During the supervisory work of the Swedish Radiation Safety Authority (SSM), a need was identified to develop the methods used when evaluating control room work in the central control rooms of nuclear power plants. Benchmarking is commonly used today, with reference values from earlier Integrated System Validation (ISV), when ISV is available. Often, ISV performs well but has some weaknesses. Some of the elements of knowledge that are currently missing include how to establish strict clarity concerning the aspects that have individual importance and which aspects are important collectively, as well as how to match different measurable aspects.
Improved knowledge in this area, in addition to an advanced method, can give a credible outcome and provide guidance when formulating specifications of requirements for requisite skills, provide input for education and training programmes which may need sharper focus, and achieve a higher level of knowledge in-house at SSM in relation to supervision in the field.
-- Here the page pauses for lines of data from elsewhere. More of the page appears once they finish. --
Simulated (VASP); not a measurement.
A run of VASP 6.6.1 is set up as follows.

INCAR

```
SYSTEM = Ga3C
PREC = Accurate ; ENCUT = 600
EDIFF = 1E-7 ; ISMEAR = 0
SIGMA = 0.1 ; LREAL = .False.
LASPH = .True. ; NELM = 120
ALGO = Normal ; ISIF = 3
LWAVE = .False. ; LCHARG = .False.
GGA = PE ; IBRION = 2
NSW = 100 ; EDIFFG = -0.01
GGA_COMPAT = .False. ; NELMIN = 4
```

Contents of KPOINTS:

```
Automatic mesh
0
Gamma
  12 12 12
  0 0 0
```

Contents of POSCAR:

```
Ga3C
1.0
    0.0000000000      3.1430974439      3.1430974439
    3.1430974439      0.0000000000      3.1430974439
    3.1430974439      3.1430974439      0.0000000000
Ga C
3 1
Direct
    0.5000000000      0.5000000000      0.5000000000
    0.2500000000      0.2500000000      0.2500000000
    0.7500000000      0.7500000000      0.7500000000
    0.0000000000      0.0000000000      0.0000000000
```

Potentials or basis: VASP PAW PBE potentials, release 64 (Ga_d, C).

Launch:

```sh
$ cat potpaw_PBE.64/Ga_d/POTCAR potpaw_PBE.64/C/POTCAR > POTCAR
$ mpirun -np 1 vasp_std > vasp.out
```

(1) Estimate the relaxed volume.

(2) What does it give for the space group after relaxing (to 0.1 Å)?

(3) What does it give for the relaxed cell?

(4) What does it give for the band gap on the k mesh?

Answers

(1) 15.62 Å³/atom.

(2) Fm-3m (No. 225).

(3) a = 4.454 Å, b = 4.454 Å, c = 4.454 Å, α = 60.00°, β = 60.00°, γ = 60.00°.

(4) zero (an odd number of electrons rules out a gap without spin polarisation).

The assignment to investigate the methods used when evaluating control room work in the central control rooms was given to GEISTT, which as part of a research project, placed a focus on how the methods of evaluation might be improved. This was done by means of an in-depth study of how data can be analysed and presented using a static method for modelling called Structural Equation Modelling (SEM). Examples of useful output from/benefits of SEM include the possibility to integrate the analysis of several different data collection methods and scales, as well as the possibility to present the outcomes in a way defining the factors of greatest significance, e.g. in order to illustrate acceptance values for different criteria. SEM can also be used for plant modifications both large and small.
The method has not yet been applied by the Swedish nuclear power industry. On the other hand, forms of cooperation for development of evaluation methods have been established not only with other agencies that regulate the nuclear power industry, but also with IFE/Halden, which have shown great interest. Based on the stringency and the outcomes produced within the project, SSM expects that further research will be carried out using quantities of data designed to better suit SEM, to which other sources of funding will also contribute.
The results indicate that SEM is a statistical modelling method that can meet needs and increase the level of knowledge to possibly benefit individual facilities, educational institutions and the Authority. The results also indicate that when conducting evaluations, it is essential from the outset, prior to the evaluations, to conscientiously look into how measures and variables are formulated and to set the parameters for the quantity of data while considering how the outcomes should be collected and analysed.
Need for further research
A current evaluation method such as ISV is designed to make detailed information available regarding Human Error Discrepancies, which is specific to and appropriate for the nuclear power plant in question, and limited to benchmarking only at this facility. However, since there is a need to have capability to perform comparisons on a more general level in order to develop this area of competence, SSM has established that there is a need for further research. One need that has been identified is investigating whether it is valuable to study the outcomes from previous evaluations of integrated systems and to raise them to a higher level of abstraction for the purpose of achieving comparability and reinforcing the reference values.